Donald Trump’s presidency may boost the economy—but only in the short run.
The Republican presidential nominee’s plan to lower the corporate tax rate and individual taxes would increase federal debt, according to a study the Penn Wharton Budget Model released in tandem with the Tax Policy Center Monday.
Trump’s tax plan would initially boost gross domestic production by 1.12% and jobs by 1.7 million more than what both would have been in 2018 without his plan. But by 2027, the results of those tax cuts would push GDP 0.43% lower, and cut some 692,000 jobs.
If the government continued spending as much as Trump proposed, the U.S. could lose 11 million jobs by 2040, said Kent Smetters, professor of economics and public policy at Wharton who led the development of the model, in a Monday interview at the university.
“Almost all the bang comes early on” in Trump’s tax plan, Smetters said in the interview. “However, over time, because his plan is unbalanced fiscally, it’s going to produce fairly large deficits.”
Those budget deficits would theoretically crowd out private investments in the long term, leading to an economic slow down.
Democratic presidential nominee Hillary Clinton’s tax plans, however, would be “fairly neutral on the economy in the short run.”

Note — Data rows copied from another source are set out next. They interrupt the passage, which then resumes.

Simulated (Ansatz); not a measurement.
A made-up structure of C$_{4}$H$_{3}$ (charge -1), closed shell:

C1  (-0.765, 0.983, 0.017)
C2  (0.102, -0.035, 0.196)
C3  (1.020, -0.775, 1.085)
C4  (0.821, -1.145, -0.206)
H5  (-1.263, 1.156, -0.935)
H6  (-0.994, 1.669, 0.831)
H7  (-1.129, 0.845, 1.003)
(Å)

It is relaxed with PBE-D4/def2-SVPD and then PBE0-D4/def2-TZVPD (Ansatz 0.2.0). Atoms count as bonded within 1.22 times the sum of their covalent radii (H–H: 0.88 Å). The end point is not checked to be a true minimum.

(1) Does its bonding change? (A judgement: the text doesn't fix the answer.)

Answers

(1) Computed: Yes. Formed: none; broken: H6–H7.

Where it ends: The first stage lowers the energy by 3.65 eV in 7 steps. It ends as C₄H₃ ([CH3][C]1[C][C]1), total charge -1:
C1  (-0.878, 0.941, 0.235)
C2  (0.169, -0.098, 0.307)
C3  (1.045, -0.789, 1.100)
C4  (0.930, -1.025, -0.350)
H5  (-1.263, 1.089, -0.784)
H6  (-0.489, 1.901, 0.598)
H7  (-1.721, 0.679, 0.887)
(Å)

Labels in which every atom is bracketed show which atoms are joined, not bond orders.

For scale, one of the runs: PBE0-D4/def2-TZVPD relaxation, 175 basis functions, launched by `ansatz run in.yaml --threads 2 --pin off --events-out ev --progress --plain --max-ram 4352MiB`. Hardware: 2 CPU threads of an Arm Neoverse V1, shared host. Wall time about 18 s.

Clinton’s tax plan would shrink GDP by 0.19% and add just 282,012 positions by 2018. But by 2027, Clinton’s policies would lead the GDP up by 0.4%, and add 645,161 jobs. By 2040, the U.S. would have added some two million jobs in comparison to what that figure would have been without her.
The Committee for a Responsible Budget has estimated that Trump’s overall budget plans would increase the national debt by some $11.5 trillion.